The significance of US Ex-Im
US Ex-Im – a leading project finance lender to emerging markets – ceased active lending on Tuesday night (30 June 2015), after Congress allowed the bank’s charter to lapse.
The bank’s demise may prove short-lived, though a revival is doubtful before the August 2015 congressional recess. Congress is more likely to re-authorise Ex-Im as part of an essential appropriations bill than as standalone legislation.
Without a re-authorisation, or until Congress grants one, US Ex-Im will persist in reduced form. It will continue as a portfolio manager – the US government will honour its financial obligations under existing loans – though layoffs are possible.
Declining volumes
In fiscal years 2011 through 2013, US Ex-Im’s structured finance department approved about $10 billion in annual loans and guarantees. Several recent landmark projects have benefited from US Ex-Im finance, including STAR Rafineri in Turkey, the Roy Hill iron ore project in Australia and the Sadara petrochemicals project in Saudi Arabia.
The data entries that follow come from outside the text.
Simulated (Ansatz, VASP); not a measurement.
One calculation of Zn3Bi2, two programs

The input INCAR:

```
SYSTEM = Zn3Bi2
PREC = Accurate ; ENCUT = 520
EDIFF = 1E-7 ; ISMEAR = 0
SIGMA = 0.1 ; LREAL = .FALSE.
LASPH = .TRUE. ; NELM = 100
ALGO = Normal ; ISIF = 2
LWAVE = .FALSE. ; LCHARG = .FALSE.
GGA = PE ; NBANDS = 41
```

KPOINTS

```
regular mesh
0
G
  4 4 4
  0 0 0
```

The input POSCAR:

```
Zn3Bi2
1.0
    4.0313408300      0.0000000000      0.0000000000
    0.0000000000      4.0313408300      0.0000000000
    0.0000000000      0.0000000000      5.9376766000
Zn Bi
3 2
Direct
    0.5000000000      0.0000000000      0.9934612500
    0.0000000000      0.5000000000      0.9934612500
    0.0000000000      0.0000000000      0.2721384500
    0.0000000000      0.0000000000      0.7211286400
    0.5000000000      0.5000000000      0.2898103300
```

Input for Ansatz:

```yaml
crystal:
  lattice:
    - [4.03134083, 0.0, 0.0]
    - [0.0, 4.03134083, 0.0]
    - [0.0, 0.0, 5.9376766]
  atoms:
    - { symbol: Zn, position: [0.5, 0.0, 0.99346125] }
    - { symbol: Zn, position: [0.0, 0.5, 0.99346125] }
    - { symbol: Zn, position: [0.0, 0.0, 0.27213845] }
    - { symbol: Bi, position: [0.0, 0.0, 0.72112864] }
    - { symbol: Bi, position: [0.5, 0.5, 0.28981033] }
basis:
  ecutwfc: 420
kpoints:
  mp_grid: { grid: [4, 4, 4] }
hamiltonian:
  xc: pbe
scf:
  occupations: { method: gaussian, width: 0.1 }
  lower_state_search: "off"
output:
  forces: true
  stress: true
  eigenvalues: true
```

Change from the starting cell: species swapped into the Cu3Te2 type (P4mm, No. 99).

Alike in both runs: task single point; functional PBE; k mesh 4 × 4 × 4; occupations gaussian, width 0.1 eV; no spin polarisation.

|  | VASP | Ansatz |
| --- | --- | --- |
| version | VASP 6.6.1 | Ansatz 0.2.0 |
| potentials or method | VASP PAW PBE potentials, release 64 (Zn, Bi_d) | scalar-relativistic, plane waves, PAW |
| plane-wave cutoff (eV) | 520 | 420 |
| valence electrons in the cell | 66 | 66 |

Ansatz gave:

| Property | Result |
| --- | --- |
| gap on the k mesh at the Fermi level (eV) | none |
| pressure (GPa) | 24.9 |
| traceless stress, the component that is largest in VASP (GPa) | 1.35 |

“After the global financial crises in 2008 and 2010, Ex-Im Bank filled the gap,” says John Schuster, a principal at 32 Advisors in Washington, DC, who headed US Ex-Im’s structured finance group from October 2010 through May 2014. “A lot of finance swung to Ex-Im Bank and exports swung to the US as the result of Ex-Im Bank’s lending programmes.”
But the expectation of Ex-Im’s sunset – or at least its hiatus – contributed to a recent fall in its lending volumes. Annual volumes waned to less than $2 billion in this fiscal year, which ends in September 2015.
“You don’t see the same robust volumes today in part because of the political uncertainty affecting the bank,” Schuster says. “Why come to the bank if it looks like it may be closed for new business?”
The need for US Ex-Im has lessened as available liquidity, and the number of active lenders, has surged since 2012, when the effects of the Eurozone crisis began to ease. Sponsors have more choices today, and export-import banks are competing to finance contracted assets.
“We could have opted for Korea Ex-Im or US Ex-Im,” says a Washington, DC-based infrastructure attorney who is advising on a foreign project financing. “With US Ex-Im going away, we have our decision made for us.”
Politics
US Ex-Im’s charter mandates periodic congressional re-authorisations – about every four years. Congress has re-authorised the bank 16 times, President Barack Obama noted in an op/ed published Wednesday in multiple newspapers.
But as the latest deadline approached, Congress failed to schedule a vote.
“The support in Congress is there,” Obama wrote in The Boston Globe, among other newspapers. “Strong majorities of Democrats and Republicans have said they’d vote yes to reauthorize the bank. Congressional leaders just need to call a vote.”
A small band of congressional Republicans managed to ward off that vote before the authorisation deadline. Atlanta-based Delta Airlines lobbied against re-authorisation, noting US Ex-Im’s support for Boeing’s sales of aircraft to Delta competitors.
Jeb Hensarling, the chairman of the House Financial Services Committee and perhaps the most vocal opponent of the bank, contends that nearly 99% of US exports don’t use US Ex-Im support.
The shutdown of the bank, Hensarling said in a statement, “is a small step toward renewing a competitive free-market economy and arresting the rise of the progressive welfare state and the cronyism connected to it. Ex-Im is not only corporate welfare, it is corporate welfare for foreign companies and countries.”
Opposition to US Ex-Im bubbled up after the emergence, in 2009, of the Tea Party, a conservative populist movement that has championed governmental fiscal restraint.
Since then US Ex-Im has faced multiple potential shutdowns. The bank braced for a shutdown before a May 2012 deadline. In September 2014 Congress granted a short-term extension of the bank’s charter as part of a funding bill, but some Republicans in the House of Representatives pledged then to subject the bank to standalone scrutiny this year.
Export-import banks
US Ex-Im may not be as essential to project finance today, but Schuster says that the bank will be missed if there’s another market disruption. “If the current problems in Greece have global repercussions, that need could re-materialise,” he says.
Some rival export-import banks, including Korea Ex-Im and the Japan Bank for International Cooperation (JBIC), offer direct loan products. They will benefit from US Ex-Im’s absence, as will the Asian Infrastructure Investment Bank, the new China-sponsored multilateral. Several European export-import banks, including Germany’s Euler Hermes, offer guarantees alone.
In June 2015, 60 countries hosted 85 active export credit agencies. “There are now 59 countries and the US is not one of them,” Schuster says.